A reader writes

A reader writes 2014-12-31T17:44:20-07:00

I hope you had a restful Thanksgiving holiday. I am a regular reader and frequent commenter on your blog. I am watching “A Christmas Carol” right now, the version starring George C. Scott.

I have a few questions for you. First, which version, and there are many, do you think is the best version of “A Christmas Carol”? The second, and this is a more theological question, is what do you think of Jacob Marley? Is he a soul released from Purgatory or a manifestation from Hell? I would guess that since he is allowed to roam the earth and is concerned for the welfare of Scrooge that he is actually allowed to be released from Purgatory. But, the rich man in Hell, from the Gospel also was concerned to keep his brothers from suffering his fate, so this is a toss up for me. Since, Dickens wasn’t Catholic, I assume he was an Anglican, I can’t imagine that Marley would be portrayed in Purgatory.

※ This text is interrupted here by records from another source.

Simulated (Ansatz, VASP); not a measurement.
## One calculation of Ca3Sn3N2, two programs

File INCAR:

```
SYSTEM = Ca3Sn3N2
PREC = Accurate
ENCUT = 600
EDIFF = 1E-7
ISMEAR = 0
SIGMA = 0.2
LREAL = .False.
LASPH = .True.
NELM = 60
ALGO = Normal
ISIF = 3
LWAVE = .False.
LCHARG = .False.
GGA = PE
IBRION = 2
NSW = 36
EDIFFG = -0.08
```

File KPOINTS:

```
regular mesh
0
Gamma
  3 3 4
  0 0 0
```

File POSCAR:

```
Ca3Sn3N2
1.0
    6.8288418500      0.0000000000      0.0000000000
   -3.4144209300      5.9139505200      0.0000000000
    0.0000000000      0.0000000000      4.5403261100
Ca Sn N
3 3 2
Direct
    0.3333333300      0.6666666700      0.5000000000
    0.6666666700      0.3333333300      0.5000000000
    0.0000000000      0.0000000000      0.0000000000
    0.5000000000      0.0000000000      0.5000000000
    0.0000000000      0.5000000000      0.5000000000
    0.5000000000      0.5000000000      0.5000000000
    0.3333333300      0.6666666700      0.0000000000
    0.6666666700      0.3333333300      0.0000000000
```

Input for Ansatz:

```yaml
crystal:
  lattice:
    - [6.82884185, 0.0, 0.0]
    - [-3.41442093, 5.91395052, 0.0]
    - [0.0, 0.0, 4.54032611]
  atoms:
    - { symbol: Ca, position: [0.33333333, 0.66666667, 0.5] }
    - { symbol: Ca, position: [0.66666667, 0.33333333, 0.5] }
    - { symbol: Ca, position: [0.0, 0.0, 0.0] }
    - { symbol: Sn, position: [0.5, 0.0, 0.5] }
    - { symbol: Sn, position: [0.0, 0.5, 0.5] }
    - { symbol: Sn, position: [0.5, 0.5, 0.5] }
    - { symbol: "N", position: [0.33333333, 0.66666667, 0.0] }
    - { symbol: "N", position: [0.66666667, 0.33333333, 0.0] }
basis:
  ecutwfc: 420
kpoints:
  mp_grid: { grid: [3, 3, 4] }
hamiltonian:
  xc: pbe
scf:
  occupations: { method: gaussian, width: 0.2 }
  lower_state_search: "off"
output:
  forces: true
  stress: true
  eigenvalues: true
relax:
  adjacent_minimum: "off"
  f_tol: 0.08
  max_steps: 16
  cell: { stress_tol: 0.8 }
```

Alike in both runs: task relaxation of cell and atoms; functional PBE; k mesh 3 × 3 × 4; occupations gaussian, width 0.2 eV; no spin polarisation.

I love your blog and hope to read more good stuff.

P.S. I wouldn’t object if you posted this and answered it on your blog, it would boost my ego. 🙂

I live to boost egos!

Actually, I think Scott’s version is pretty good. I’m also a big fan of Alistair Sim’s performance in the 1951 version. Particularly good is his redeemed Scrooge on Christmas morning. I’ve never seen anything that equals that.

I should also say I have a soft spot for this, simply because it is the very first versionh of the tale I ever saw and it is instantly transports me back to the early and mid 60s and my earliest memories of Christmas:

http://www.youtube.com/watch?v=42STDxJUXyk

The great thing about childhood is that it is untroubled by questions of taste, style, class, or literary fidelity. We used to have a cereal bowl with pictures of Snap, Krackel, and Pop on it. For years, my kids called it “the fancy bowl” and vied for possession of it each morning. 🙂

As to the vexing question of Jacob Marley, I’m not sure Dickens is interested in the question. He’s an Englishman telling a ghost story in the grand English ghost story tradition and seems to not have troubled his head too much about that question of where they come from or where they go when they leave. There does seem to be something both hellish and purgatorial about him. He is fanned by unseen hot drafts which suggest he is in hell, but there is also the curious fact that he seems to genuinely care about Scrooge and has “procured” this chance and hope for him. That would suggest a spark of charity still flickers in his breast. On the other hand, he describes the souls who fill the night as having lost the power to interfere for good forever–which seems like a rather hellish doom.

Bottom line: I think Dickens probably gave as much thought to this as Lucas did to the question of whether a parsec is a unit of time or distance. He was going for “spooky”, not “theologically accurate”. By all accounts, he seems to have succeeded. 🙂

By the way, the Three Ghosts of Christmas are, of course, meant to remind us of the Blessed Trinity. Dickens was a standard issue Victorian Anglican in his religious opinions, so far as I can tell.